New Labour’s blind spot about class
July 21st, 2009If John Bercow discovered sex and New Labour at the same time, as some Tory wags wouold have it, New Labour is now discovering class and elections at the same time, though it’s almost certainly too late. But Alan Milburn’s thesis on reversing Britain’s declining social mobility, published today, is still interesting in highlighting one of this country’s major problems, namely the widening abyss in aspiration and performance between the classes. Pity is however that New Labour, with its emphasis on unbridled markets and ballooning inequality, has played a large part in creating the problem in the first place, and is not exactly best placed to resolve the problem now. Even so, Milburn’s strictures deserve attention: would they create a more open and fairer channel for talent from whatever provenance it comes?
He suggests that universities, particularly the top 13, should give more preference to bright pupils from lower-income homes, not on the basis of positive discrimination which he rejects, but taking account of the context of a school student’s educational performance, i.e. s/he will probably have had to work harder than a competitor from a better-off home. Fair point, but in practice very subjective, and if applied widely and robustly it could well lead to challenges in court from better-off parents. He proposes no-fee degrees for students who stay at home, though that perversely may divert bright but poor students from travelling to better universities. He calls for a child education credit (voucher) so that poorer students in under-performing schools can attend more popular schools, but that would be at the expense of less-performing schools being stripped of whatever talent they have. He inveighs against unpaid internships as the new exclusive step pushing the well-off up the career ladder, and proposes instead a benchmark (Kitemark) obtained either paid (wages) or unpaid (by grants).
All these are are useful, at a price, but they really don’t get to the heart of the matter. The British class system will not be fundamentally changed by mechanistic tweakings here and there, valuable in some cases though they might be. Milburn’s report is called ‘Unleashing Aspirations’, but the central problem is that while most middle-class families instinctively do have aspirations for their children to get to university and beyond, far too many working-class families still regard the educational system as a barrier to be traversed rather than as an opportunity to be grasped. Yes, they have aspirations for their children, but of a very different kind. Milburn admits “there are some people who don’t even aspire to a professional job”, as though that were a revelation. It’s been a fact of life ever since the modern educational system was established, even after the great reforming 1944 Education Act.
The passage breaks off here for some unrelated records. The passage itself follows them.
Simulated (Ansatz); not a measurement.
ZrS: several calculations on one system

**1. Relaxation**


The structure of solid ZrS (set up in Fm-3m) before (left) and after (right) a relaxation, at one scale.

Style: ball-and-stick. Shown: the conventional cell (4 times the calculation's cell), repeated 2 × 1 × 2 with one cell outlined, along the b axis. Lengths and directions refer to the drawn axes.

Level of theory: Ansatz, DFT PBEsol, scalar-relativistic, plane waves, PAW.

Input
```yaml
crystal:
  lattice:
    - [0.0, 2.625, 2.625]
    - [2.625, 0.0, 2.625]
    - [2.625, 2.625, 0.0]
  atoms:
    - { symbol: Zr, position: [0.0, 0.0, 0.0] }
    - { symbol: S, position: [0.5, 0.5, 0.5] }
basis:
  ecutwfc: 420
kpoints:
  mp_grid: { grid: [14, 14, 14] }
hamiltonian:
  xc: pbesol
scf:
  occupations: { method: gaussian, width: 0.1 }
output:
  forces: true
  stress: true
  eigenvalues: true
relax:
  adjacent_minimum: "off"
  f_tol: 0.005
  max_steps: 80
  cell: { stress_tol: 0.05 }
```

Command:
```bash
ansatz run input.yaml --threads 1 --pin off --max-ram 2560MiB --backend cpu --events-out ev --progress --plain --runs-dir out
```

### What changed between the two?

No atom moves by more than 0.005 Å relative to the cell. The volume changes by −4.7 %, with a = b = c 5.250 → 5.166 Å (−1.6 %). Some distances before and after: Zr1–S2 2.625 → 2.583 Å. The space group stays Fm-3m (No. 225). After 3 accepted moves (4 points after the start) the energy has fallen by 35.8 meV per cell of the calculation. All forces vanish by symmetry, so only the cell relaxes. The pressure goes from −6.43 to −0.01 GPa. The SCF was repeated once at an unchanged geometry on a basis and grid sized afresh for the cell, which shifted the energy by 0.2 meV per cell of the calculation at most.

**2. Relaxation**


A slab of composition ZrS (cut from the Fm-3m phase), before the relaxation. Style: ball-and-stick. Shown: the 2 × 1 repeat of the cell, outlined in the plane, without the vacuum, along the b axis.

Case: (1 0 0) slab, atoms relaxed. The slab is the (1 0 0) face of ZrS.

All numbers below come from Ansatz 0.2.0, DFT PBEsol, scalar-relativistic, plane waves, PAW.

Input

So how is this tackled more fundamentally than Milburn envisages? It means changing the perceptions, attitudes and ambitions of a large proportion of families, particularly in poorer neighbourhoods. One way to do this would be to make it part of a teacher’s job to make contact at their own homes with the parents of all the children for whom they are responsible (or at least those who never attend school evenings) and to talk with them about their child’s experience and performance at school, why it is important, and what opportunities it opens up. This may come as a revelation to many parents, but their cooperation (which may not come easily and may require difficult and sensitive handling) may well be more crucial to ‘unleashing aspirations’ than anything the school can do by itself. Class stereotypes learnt at home, as Denis Marsden found in his ground-breaking book in 1962 about working-class children at grammar schools, are often the biggest inhibitor of engagement and commitment without which aspirations will never take root.
The other central problem, which New Labour and the Tories may well find it impossible to overcome, is that a profoundly unequal society will never offer equal opportunity to those at the bottom of the pile. Scandinavia offers the most equal countries in Europe and achieves most social mobility. The US is the most unequal of all and has least mobility, despite the absurd fantasy that anybody can get to the top. The UK is, tragically, getting closer to the US pattern, and until that changes drastically any talk of unleashing aspirations is just rhetoric.